4.5 - The Content Partner acknowledges that its use of Aggregator's Marks shall not create for itself any rights in such marks and if any such rights are created Aggregator undertakes to assign such rights to Aggregator or as it shall otherwise direct.
4.6 - Aggregator warrants and undertakes to the Content Partner that the use of Aggregator's Marks for the purposes of and in accordance with this Agreement will not infringe the Intellectual Property Rights of any third party.
5. Confidentiality
5.1 - The Content Partner will keep confidential any Proprietary Information and/or any information obtained from Aggregator in pursuance of this Agreement and neither will divulge the same to any third party (except such of its employees contractors and agents as may need to know the same for the purposes of the implementation of this Agreement and who agree to be bound by the provisions of this clause) or use the same (except as is reasonably necessary for the performance of obligations arising under this Agreement without the consent in writing of the other.
5.2 - The obligations aforesaid shall not apply to any material or information which :-
5.2.1 - is in the public domain (other than as a result of a breach of this Agreement);
5.2.2 - the receiving party can clearly demonstrate was already known to him;
5.2.3 - is lawfully disclosed to him by a third party (without breach of any obligation of confidentiality on the part of the disclosing party );
5.2.4 - is ordered to be disclosed by any court or other tribunal of competent jurisdiction.
6. Ownership of Data
6.1 - All customer data and any other Proprietary Information relating to the direct sale of the Partner Content through the Aggregator or Aggregator affiliated or branded portal is owned by Aggregator and the Content Partner.
7. Term
7.1 - This is a perpetual contract, unless either parties (Aggregator or the Content Partner decides) to terminate this contract giving 30 days notice.
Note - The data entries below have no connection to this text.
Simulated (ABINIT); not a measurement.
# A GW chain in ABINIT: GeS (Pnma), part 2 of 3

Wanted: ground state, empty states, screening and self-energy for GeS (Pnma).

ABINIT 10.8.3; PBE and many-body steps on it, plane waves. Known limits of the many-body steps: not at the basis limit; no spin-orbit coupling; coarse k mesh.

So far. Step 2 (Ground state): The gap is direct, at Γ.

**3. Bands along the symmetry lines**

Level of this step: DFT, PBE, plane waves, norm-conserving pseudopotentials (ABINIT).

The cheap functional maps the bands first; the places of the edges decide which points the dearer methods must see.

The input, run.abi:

8. Exclusion of all Damages
8.1 - To the maximum extent permitted by applicable law, in no event shall Aggregator be liable for any consequential, incidental, direct, indirect, special, punitive or other damages whatsoever (including, without limitiation, damages for any injury to person of property, damages for loss of profits, business interruption, loss of business information, for loss of privacy for failure to meet any duty including of good faith or of reasonable care, for negligence, and for any pecuniary or other loss whatsoever) arising out of or in any way related to the use of or inability to use the Partner Content(s), whether based on contract, tort, negligence, strict liability or otherwise, even if Aggregator has been advised of the possibility of such damages. The exclusion of damages shall be effective even if any remedy fails of its essential purpose.
9. Entire Agreement
9.1 - This Agreement contains all the terms which the Parties have agreed in relation to the transactions provided for by this Agreement and neither of the parties have been included to enter this Agreement by a statement or promise which it does not contain. This shall not exclude any liability which a party would otherwise have to the other party in respect of any statement made fraudulently by that party prior to the date of this Agreement.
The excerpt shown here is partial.